The premise of LOVE, a new play from Alexander Zeldin is this ‘It’s the run up to Christmas. In a city where over 50,000 households are living in temporary accommodation, three families find themselves without a home. A middle-aged man and his elderly mum, a young family with a baby on the way, a Syrian refugee and a newly arrived woman from Sudan. Strangers. Forced together. No space is personal’.
Set in a hostel run by an unknown local authority, the play is confronting, raw, intimate and thought provoking. The house lights are kept on during the entire performance, so the audience is drawn into the lives of families on stage. As the performance is an hour and 45 minutes, there’s no interval. This means there’s no chance for the audience to step outside and away from what is taking place on stage. A deliberate attempt to ensure the audience knows that for some of the families living in these conditions that their feelings of hopelessness are very real.

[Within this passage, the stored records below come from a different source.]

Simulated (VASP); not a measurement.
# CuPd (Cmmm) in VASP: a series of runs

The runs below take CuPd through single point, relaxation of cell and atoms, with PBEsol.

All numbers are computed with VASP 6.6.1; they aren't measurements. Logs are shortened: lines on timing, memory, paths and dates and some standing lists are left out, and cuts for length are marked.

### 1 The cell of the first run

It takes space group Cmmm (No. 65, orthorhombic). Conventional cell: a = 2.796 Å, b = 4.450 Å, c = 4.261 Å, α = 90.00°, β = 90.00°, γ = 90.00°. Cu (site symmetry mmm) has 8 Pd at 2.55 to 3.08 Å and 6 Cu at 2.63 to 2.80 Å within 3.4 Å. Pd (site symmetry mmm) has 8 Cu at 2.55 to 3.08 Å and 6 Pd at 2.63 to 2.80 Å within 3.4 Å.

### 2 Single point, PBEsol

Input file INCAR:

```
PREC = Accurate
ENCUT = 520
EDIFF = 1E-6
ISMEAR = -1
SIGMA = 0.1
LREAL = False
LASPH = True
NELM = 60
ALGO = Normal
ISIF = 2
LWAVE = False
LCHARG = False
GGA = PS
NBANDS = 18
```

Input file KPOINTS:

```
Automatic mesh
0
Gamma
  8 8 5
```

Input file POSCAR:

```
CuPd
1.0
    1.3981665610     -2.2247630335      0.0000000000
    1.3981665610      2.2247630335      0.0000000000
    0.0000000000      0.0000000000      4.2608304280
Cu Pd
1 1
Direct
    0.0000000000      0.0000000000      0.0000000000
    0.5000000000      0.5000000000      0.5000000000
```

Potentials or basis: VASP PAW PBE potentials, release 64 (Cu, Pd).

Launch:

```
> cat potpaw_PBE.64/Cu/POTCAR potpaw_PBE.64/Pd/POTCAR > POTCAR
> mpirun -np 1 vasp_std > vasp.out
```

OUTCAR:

At times the play was humorous, as even in the bad times, families come together and find humour and light. The struggle to keep a family together in trying times is portrayed wonderfully by the actors, especially by Janet Etuk. One scene in particular is played with such an emotional intensity that it’s hard to watch, yet hard to look away from.
While I enjoyed LOVE and it was different from anything I’d seen before, I left the theatre feeling unsatisfied. There was no resolution. The audience is left wondering what’s next? What does the future hold for the families? It’s what is expected when you see a theatre production. Even if the ending ends in tragedy, you have a resolution. Maybe that’s what the writer intended. He wanted the audience to leave the theatre feeling the desperation and stigma that surrounds someone when they are caught up in the cycle of having to navigate through council politics and homelessness. As I said before, the play is thought provoking.
If you like your plays light, this isn’t the play for you. It’s dark at times and may leave you feeling uncomfortable. Which is like life. Life isn’t always sunshine and puppy dogs. Ultimately theatre and art is supposed to make you feel. It’s supposed to make you think differently. It’s supposed to make you question the way things are. LOVE achieves all these things.
LOVE plays in the Dorfman Theatre until 10 January and is produced in association with Birmingham Repertory Theatre where it will appear 26 Jan – 11 Feb 2017.